The Conquest of South Bali

At the time of Holland’s final conquest of Bali in 1906, the island was administered by autonomous lords and their officials. Each of its nine warring principalities-Klungkung, Karangasem, Mengwi, Badung, Bangli, Tabanan, Gianyar, Buleleng and Jembrana-was separated by sharply demarcated borders and each competed for the loyalty, support, and deference of the population.

In May 1904 the small Chinese steamer Sri Koemala was wrecked and looted off Sanur. The owners held the Dutch government directly responsible. The Dutch, in turn, demanded the raja of Badung pays damages and punish the looters. The raja, with the support of bordering states, refused. The dickering between the Dutch and the raja dragged on for two years, with the deadlock finally used as a pretense for the Dutch to throw a complete naval blockade around southern Bali.

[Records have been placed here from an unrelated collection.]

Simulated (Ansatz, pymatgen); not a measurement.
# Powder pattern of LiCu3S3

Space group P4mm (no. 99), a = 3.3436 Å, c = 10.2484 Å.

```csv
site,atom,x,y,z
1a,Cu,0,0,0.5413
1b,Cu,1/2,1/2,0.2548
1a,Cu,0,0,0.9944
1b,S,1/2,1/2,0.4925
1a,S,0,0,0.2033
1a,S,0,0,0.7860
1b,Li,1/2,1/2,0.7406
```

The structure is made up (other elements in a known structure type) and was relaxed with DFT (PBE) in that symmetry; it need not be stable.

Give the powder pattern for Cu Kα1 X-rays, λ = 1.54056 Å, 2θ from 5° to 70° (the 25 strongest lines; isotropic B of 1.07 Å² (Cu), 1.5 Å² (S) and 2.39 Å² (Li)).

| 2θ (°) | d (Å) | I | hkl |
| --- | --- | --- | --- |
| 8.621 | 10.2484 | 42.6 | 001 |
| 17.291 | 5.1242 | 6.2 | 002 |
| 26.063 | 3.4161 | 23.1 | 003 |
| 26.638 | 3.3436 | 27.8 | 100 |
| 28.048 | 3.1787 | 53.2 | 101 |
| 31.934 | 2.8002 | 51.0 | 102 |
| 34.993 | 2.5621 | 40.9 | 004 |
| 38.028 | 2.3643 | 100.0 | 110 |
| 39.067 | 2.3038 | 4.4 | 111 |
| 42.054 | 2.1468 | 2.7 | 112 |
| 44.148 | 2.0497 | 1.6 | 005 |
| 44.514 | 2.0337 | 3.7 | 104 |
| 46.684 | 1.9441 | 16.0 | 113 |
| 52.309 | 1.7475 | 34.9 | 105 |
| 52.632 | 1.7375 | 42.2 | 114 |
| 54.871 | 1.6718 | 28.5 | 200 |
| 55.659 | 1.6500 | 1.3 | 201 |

On 15 September 1906, the Dutch anchored a large war fleet off Sanur and landed an expeditionary force of 2,000 men. Opposed on the beach at dawn the next day by Balinese attacking with golden spears, the Dutch started their final advance on Denpasar, trundling their cannons behind them. By 19 September they reached the town’s outskirts. The naval bombardment commenced early the next morning, firing the king’s palace and the houses of the princes.

The royal families of Badung were in a state of frenzy. Hopelessly outgunned but unwilling to face the humiliation of surrender, the raja invited anyone who wished to follow him in a puputan, a “fight to the end.” After ordering everything of value destroyed, the raja, his nobles, generals, ministers, courtiers, retainers, and all his relatives-men, women, and children-dressed in their most splendid ceremonial attire. They then formed a fantastic procession on great gilded palanquins of state and marched down the main avenue of Denpasar to face the Dutch rifles.

Hurriedly, interpreters were sent out by the Dutch to stop them, but they continued. Suddenly the procession stopped. The raja dismounted the palanquin, gave a signal to one of his priests, and was stabbed in the heart. Immediately, the Balinese began killing each other. The Dutch soldiers, startled by a stray shot, fired volley after volley into the crowd. As if in a trance, men and boys and loin-clothed women with loose hair savagely attacked the Dutch, while court ladies contemptuously flung gold coins and jewels at the stunned soldiers.

This fight to the death resulted in 3,600 Balinese dead and the annihilation of the entire royal family. The wives and followers of the king crawled upon his body to die; the heaps of dead became mounds. Some Balinese went among the fallen, killing the wounded with gold ‘kris’ while priests sprinkled holy water on the dead and dying. Another mad rush, led by the 12-year-old brother of the raja, was all mowed down.

The way to the burning palace was now free, over hundreds of mangled, bloodied corpses. The Dutch lost only one sergeant, stabbed to death by a woman. Only one small Balinese boy survived the massacre. Later that day, the army faced another ‘puputan’ led by the raja of Pemecutan. Dutch troops then ranged through the countryside, slaughtering the aristocracy and looting and leveling palaces.

It was not yet over. On 23 September 1906, the Dutch marched on Tabanan, the regency west of Badung. The raja offered to surrender on condition that he is allowed to retain his title and certain rights to his land. The resident, unable to answer until he consulted the colonial government, took him into custody. The following day the raja cut his own throat with a blunt ’sirih’ knife.

Two years later the only remaining independent raja at Klungkung, the Dewa Agung, launched another ‘puputan’, killing himself and his entire family. The rajas of Karangasem and Gianyar to the east, who had formerly pledged their loyalty to the Dutch, were allowed to retain their titles and land. Any remaining royalty who opposed the Dutch were exiled and their properties confiscated.

The Dutch now controlled the entire island, and the glorious Bali-Hindu theater-state, so jealously guarded and preserved for more than a thousand years, came to a bitter end. The ‘puputan’ is commemorated today with a plaque in front of the Bali Museum in Denpasar depicting men, women, and children marching to their deaths.